Business growth comes with rising costs and pressures, including maintaining a productive labour force that is able to respond to the challenges in modern food enterprises. In a 2014 food industry report prepared by Food South Australia, labour costs were shown to be the second largest input cost in the majority of food industry segments. Labour-intensive industries such as factory-based bakery and fruit and vegetable processing maintained the largest proportion of production workforce, while beer and soft drink manufacturing had a smaller proportion of production people and a larger proportion of sales and marketing staff. Clearly, positive improvements in the planning and management of labour costs within food businesses have the potential to significantly improve business performance.

Labour cost implications

In 10 out of 13 industry segments investigated in the report, the percentage of Wages for F&B companies were consistently higher than the national average, highlighting the extreme importance of labour efficiency. If you have a limited view or insight of how labour time is spent, you will be unable to see or manage your true labour costs and the factors behind margin variances. In addition, idle or underutilized workers become expenses rather than value adding employees, which can lead to hundreds of thousands of dollars going down the drain every year. In the face of increasing workloads that are typical in a rapid growth environment, hiring additional labour resources is often the initial answer for food companies. This can have a significant impact upon the cost base of the business. Expanding staff can also perpetuate manual entry and processes, which could in turn limit activity to office hours, potentially delaying production and other aspects of operations, as well as leading to significant cost implications. To optimise both labour cost and utilisation, an alternate strategy is to review the systems and tools that you are using to plan and track your labour.
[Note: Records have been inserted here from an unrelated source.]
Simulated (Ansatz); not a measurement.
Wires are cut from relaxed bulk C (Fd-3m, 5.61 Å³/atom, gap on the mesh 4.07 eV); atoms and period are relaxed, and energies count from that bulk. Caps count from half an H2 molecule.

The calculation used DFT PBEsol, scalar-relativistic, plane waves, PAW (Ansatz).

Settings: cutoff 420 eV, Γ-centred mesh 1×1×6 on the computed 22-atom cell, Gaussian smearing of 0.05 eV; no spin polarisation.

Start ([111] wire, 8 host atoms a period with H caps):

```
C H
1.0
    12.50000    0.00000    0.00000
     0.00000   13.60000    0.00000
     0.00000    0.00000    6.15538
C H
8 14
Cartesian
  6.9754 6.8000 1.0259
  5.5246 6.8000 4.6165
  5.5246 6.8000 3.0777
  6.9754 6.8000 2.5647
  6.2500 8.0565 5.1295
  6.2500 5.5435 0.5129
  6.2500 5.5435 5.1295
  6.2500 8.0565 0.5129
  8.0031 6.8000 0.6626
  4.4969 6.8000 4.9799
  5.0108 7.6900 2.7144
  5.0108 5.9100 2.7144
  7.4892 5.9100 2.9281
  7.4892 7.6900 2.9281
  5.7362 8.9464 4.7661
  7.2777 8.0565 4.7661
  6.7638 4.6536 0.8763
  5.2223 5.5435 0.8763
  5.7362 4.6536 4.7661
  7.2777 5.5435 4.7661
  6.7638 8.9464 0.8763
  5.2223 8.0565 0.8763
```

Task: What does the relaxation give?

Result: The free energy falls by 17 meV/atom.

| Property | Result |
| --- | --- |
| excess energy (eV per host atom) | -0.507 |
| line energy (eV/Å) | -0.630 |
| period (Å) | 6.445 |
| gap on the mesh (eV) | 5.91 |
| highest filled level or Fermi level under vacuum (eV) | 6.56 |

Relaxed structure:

How integrated software helps optimise your labour force

Here are some ways that integrated software can help to improve your labour costs:
  • Automation of tasks reduces the manual data processing and planning, as well as helping to minimize or eliminate human error or duplication of data input
  • Tracking and reporting upon recovered labour helps to get a realistic picture of how your labour force is contributing to the business.
  • Improved forecasting and planning helps to optimise the labour force and mitigate the number of employees that you deploy in the business
  • Allows you to reallocate existing labour time and resources to growth-promoting areas, including customer service, sales creation, and marketing initiatives
  • Encourages greater employee contribution and engagement as they move from repetitive low value tasks to value adding tasks
Integrated software can support your expansion plans and mitigate the need to incrementally grow your headcount. It can help you transition from paper-based systems and reactive labour deployment to proactive, intuitive staff management and planning.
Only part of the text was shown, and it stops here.